Person Place Thing with Randy Cohen – Featuring NEA Jazz Master Randy Weston

“Person Place Thing” is an interview show based on this idea: people are particularly engaging when they speak not directly about themselves but about something they care about. Guests talk about one person, one place, and one thing that are important to them. The result?  Surprising stories from great speakers. For twelve years Randy Cohen wrote “The Ethicist,” a weekly column for the The New York Times Magazine. His first television work was writing for Late Night with David Letterman for which he won three Emmy awards.

Host Randy Cohen will be interviewing NEA Jazz Master Randy Weston.

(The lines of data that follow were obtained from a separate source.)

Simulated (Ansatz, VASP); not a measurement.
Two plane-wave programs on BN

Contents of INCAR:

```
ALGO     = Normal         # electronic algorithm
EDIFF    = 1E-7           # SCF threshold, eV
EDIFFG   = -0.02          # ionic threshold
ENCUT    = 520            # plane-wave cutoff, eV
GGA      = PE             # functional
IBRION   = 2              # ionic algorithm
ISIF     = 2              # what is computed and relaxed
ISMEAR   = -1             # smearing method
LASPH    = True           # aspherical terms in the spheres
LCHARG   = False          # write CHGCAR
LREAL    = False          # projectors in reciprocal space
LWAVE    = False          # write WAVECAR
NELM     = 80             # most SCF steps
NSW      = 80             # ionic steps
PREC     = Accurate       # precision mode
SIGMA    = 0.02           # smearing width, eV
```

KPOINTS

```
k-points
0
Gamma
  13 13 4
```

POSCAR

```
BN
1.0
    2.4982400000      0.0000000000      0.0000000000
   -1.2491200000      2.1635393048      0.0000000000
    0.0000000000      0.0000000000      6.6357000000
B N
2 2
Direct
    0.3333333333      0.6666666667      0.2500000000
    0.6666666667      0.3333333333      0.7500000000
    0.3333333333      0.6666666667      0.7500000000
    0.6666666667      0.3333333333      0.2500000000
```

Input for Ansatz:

After contributing seven decades of musical direction and genius, Randy Weston remains one of the world’s foremost pianists and composers today, a true innovator and visionary. Encompassing the vast rhythmic heritage of Africa, his global creations musically continue to inform and inspire. “Weston has the biggest sound of any jazz pianist since Ellington and Monk, as well as the richest most inventive beat,” states jazz critic Stanley Crouch, “but his art is more than projection and time; it’s the result of a studious and inspired intelligence…an intelligence that is creating a fresh synthesis of African elements with jazz technique.” Randy Weston’s first recording as a leader came in 1954 on Riverside Records: Randy Weston Plays Cole Porter. It was in the 50’s when Randy Weston played around New York with Cecil Payne and Kenny Dorham that he wrote many of his best loved tunes, “Saucer Eyes,” “Pam’s Waltz,” “Little Niles,” and, “Hi-Fly.”  He recently received the “Legends of Jazz” award from the National Jazz Museum in Harlem.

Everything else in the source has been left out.